Customers at a few banks in the U.S. and U.K. are now being watched in ways they may have never imagined. Video cameras track their every move, from front door to information kiosk to teller desk, noting where they turn and look around, where they stop in confusion and how long they wait in line.
New high-tech security tools? No. It's a new system designed to improve customers' in-branch experiences. In one recent implementation, queuing time was reduced by 25%, from an average of 1 minute, 52 seconds to 1 minute, 28 seconds. And, the 24-second difference was found to have made a difference.
Using the cameras and related sensors and software, branch managers can track exactly how individual customers are using their branches - both historically and in real time. Onscreen alerts let managers know when current customers' waiting times are approaching maximum limits, so new teller lines can be opened and congested queues relieved.
The technology was developed by Atlanta-based Brickstream, which counts Bank of America, Wells Fargo and SunTrust among its customers. A recent TowerGroup report documents how it was used at several Lloyds TSB branches in the United Kingdom.

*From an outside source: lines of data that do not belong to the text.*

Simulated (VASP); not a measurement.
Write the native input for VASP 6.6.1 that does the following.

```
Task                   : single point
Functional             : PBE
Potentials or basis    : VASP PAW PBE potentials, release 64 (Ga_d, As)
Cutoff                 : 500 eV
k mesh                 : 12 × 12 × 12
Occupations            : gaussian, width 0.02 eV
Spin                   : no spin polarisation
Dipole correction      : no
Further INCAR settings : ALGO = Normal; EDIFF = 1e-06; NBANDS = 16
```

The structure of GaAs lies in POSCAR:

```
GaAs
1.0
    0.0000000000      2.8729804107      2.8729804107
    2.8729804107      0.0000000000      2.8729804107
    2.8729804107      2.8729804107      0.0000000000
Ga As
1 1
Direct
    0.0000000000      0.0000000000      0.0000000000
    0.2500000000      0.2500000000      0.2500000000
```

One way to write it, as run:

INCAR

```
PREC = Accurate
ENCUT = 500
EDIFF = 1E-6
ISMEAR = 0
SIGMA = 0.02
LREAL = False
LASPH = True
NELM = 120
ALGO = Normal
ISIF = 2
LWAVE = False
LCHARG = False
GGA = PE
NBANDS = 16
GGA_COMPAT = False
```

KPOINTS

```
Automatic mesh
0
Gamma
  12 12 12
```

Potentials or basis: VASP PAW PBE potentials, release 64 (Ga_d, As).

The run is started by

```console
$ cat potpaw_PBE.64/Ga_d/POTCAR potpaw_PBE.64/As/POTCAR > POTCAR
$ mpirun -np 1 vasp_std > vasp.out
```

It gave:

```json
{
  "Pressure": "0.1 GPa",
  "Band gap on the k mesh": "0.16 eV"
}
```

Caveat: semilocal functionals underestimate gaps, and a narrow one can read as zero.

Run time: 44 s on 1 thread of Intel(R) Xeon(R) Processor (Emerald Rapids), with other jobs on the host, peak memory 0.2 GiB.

The cameras feed information to a "dashboard" on managers' desktop PCs, which indicate current wait times, with 2 minutes set as the ideal and 5 minutes as the maximum. Two levels of alerts, yellow and red, indicate climbing wait times, when 10% to 20% of waiting customers are standing in line longer than the ideal limit.
This approach gives branch managers quantitative information to supplement what were previously "gut" impressions of peak times and required staffing.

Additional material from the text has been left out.